08.15.2018
Predicting results
Predicting results
This will help you establish a realistic vision for the future of your venture and can maximize its growth potential.
We should not mistake a strategic plan for a business plan. A business plan (which was a topic of a previous article) concerns short-term or medium-term objectives and the definition of the necessary steps to achieve them.
The goal of strategic planning is to set the overall goals for your business and develop a plan to achieve them. This involves taking a step back from your day-to-day operations and asking where your business is heading to and what its priorities should be.
Now and then
Controlling the progress of a business seems more difficult than ever. In all sectors, the pace of the economy is accelerating and the problems are becoming global. The distance between the decision centers and the field are increasing. The growing technicality of the issues makes the decisions more and more uncertain. Groups double in size overnight thanks to an acquisition, always increasing the complexity to manage them.
And yet, at the same time, management must always give more guarantees of controlling the situation. Markets require ambitious action plans for a clear strategy, quick results and ever-improving results, and, moreover, irreproachable forecasts. Even though the short term seems to be out of control, the business leader must place his or her action in a long-term perspective, directing the trajectory towards a well-established target. It looks like an impossible task, but some leaders have yet managed it.
Forecast and anticipate
These days, it is not enough to get a good performance, we must also be able to announce it, without being mistaken, several quarters in advance. The point is that forecasting is no longer good enough; from now on, it is necessary to predict results or to anticipate them. Nowadays, it’s not about reacting right after the event took place; we need to take action even before it happens.
With that in mind, once the strategy is determined, it is important to detect as soon as possible the deviations of the trajectory in comparison with the target. The action plans can then be reviewed and the trajectory corrected, in order to secure the achievement of the objectives that were set. Sometimes it’s the strategy or the assumptions themselves that are at stake. The company must be able to see it in time, take advantage of its mistakes and improve its strategy. Task definitely more difficult now than in previous times.
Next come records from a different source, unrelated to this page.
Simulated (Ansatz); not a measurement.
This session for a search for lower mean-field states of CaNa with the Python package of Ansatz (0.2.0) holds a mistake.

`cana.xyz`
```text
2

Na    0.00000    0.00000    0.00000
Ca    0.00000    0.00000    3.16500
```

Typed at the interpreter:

Anticipating is therefore not only very quickly detecting the warning signs of a reversal of a trend (growth of demand, loss of customers, rising costs, arrival of new competitors, for instance), but also know how to recognize when and to what degree the foundations on which the action plan was based and, therefore, must be adjusted.
Detect trends
The strategic plan should provide the means to anticipate the drifts in the long-term trajectory; in practice, it is too often focused on measuring performance in the short term. Anticipating means, in particular, listening to markets and customers, and detecting components that indicate trends.
Thus, the most advanced companies reason in terms of direction or trend, rather than absolute values. For example, they track the number of customers won and lost rather than the simple evolution of the number of customers, in order to be able to detect a decrease in the satisfaction or the effect of a competing marketing campaign. They are also open to external data: market share, changes in customer expectations, macroeconomic data, competition actions, etc.
Model the uncertain
Without pretending to control all the factors of uncertainty, it is possible to evaluate their consequences. This implies knowing how to model the effects of changes of the various parameters relating to external and internal factors on the company’s performance. Such a model must be as simple as possible and rely on a few key factors.
Exceed the budget horizon
Even if all the companies carry out a medium or long-term plan every year, in practice most people base their entire plan on an annual budget and the measurement of deviations from it. Often the budget objectives are fiercely negotiated and serve as a basis of an individual motivation system. Everyone keeps their eyes fixed on reaching their annual goals, and neglects to prepare for the future. Worse, if the situation requires to put back plans of action, and therefore to review the objectives! We then face strong resistance of the organization as well as the individuals to change the reference framework.
To break this deadlock, some companies have adopted what is called the sliding forecast regime. At the end of the year, they replace a permanent or constant horizon, most often five or six quarters, according to the cycle specific to their sector of activity. Some of these pioneering companies went so far as to simply deleting the annual budget altogether. Operational staff must then learn to reason beyond the annual horizon, to identify trend indicators and critical parameters, to trust their internal partners and to make an informed commitment. It is up to the management to breathe this culture of learning and predicting.
This article is for general, indicative purpose only and should not be considered investment advice. Florida Connexion is not liable for any financial loss, damage, expense or costs arising from your investment decisions based on this article.